Creating an OBS Table Using the DataSource Syntax

Function

Create an OBS table using the DataSource syntax.

The main differences between the DataSource and the Hive syntax lie in the supported data formats and the number of supported partitions. For details, see syntax and precautions.

You are advised to use the OBS parallel file system for storage. A parallel file system is a high-performance file system that provides latency in milliseconds, TB/s-level bandwidth, and millions of IOPS. It applies to interactive big data analysis scenarios.

Usage

The size of the table will not be calculated during table creation.
When data is added, the table size will be changed to 0.
You can view the table size on OBS.

Precautions

The table and column names are case-insensitive.
Descriptions of table names and column names support only string constants.
During table creation, you need to specify the column name and corresponding data type. The data type is primitive type.
If a folder and a file have the same name in the OBS directory, the file is preferred as the path when creating an OBS table.
During table creation, if the specified path is an OBS directory and it contains subdirectories (or nested subdirectories), all file types and content in the subdirectories are considered table content.
Ensure that all file types in the specified directory and its subdirectories are consistent with the storage format specified in the table creation statement. All file content must be consistent with the fields in the table. Otherwise, errors will be reported in the query.
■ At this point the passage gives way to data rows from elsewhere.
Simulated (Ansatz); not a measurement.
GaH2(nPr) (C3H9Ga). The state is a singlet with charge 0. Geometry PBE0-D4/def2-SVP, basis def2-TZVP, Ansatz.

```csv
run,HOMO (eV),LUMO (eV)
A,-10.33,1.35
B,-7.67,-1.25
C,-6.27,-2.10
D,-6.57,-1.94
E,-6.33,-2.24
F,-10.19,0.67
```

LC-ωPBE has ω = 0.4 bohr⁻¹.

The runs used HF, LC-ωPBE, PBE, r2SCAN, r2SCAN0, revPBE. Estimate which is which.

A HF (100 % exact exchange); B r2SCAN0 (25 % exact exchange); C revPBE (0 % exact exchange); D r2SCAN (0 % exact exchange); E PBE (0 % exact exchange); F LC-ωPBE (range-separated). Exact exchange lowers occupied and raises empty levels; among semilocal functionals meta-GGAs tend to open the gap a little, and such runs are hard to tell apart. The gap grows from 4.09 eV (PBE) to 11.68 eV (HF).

You can set multiLevelDirEnable to true in the OPTIONS statement to query the content in the subdirectory. The default value is false (Note that this configuration item is a table attribute, exercise caution when performing this operation). Hive tables do not support this configuration item.
The OBS storage path must be a directory on OBS.
When a partitioned table is created, the column specified in PARTITIONED BY must be a column in the table, and the partition type must be specified. The partition column supports only the string, boolean, tinyint, smallint, short, int, bigint, long, decimal, float, double, date, and timestamp type.
When a partitioned table is created, the partition field must be the last one or several fields of the table field, and the sequence of the partition fields must be the same. Otherwise, an error occurs.
A maximum of 7,000 partitions can be created in a single table.
The CREATE TABLE AS statement cannot specify table attributes or create partitioned tables.

Syntax

CREATE TABLE [IF NOT EXISTS] [db_name.]table_name 
  [(col_name1 col_type1 [COMMENT col_comment1], ...)]
  USING file_format 
  [OPTIONS (path 'obs_path', key1=val1, key2=val2, ...)] 
  [PARTITIONED BY (col_name1, col_name2, ...)]
  [COMMENT table_comment]
  [AS select_statement]

Keywords

IF NOT EXISTS: Prevents system errors when the created table exists.
USING: Storage format.
OPTIONS: Property name and property value when a table is created.
COMMENT: Field or table description.
PARTITIONED BY: Partition field.
AS: Run the CREATE TABLE AS statement to create a table.

Parameter

**Table 1** Parameter description
Parameter	Description
db_name	Database name The value can contain letters, numbers, and underscores (_), but cannot contain only numbers or start with a number or underscore (_).
table_name	Name of the table to be created in the database The value can contain letters, numbers, and underscores (_), but cannot contain only numbers or start with a number or underscore (_). The matching rule is *^(?!_)(?![0-9]+$)[A-Za-z0-9_$]$**. Special characters must be enclosed in single quotation marks ('').
col_name	Column names with data types separated by commas (,) The column name contains letters, digits, and underscores (_). It cannot contain only digits and must contain at least one letter.
col_type	Data type of a column field
col_comment	Column field description
file_format	Input format of the table. The value can be orc, parquet, json, csv, or avro.
path	OBS storage path where data files are stored. You are advised to use an OBS parallel file system for storage. Format: obs://bucketName/tblPath bucketName: bucket name tblPath: directory name. You do not need to specify the file name following the directory. For details about attribute names and values during table creation, see Table 2. For details about the table attribute names and values when file_format is set to csv, see Table 2 and Table 3.
table_comment	Description of the table
select_statement	The CREATE TABLE AS statement is used to insert the SELECT query result of the source table or a data record to a new table in OBS bucket.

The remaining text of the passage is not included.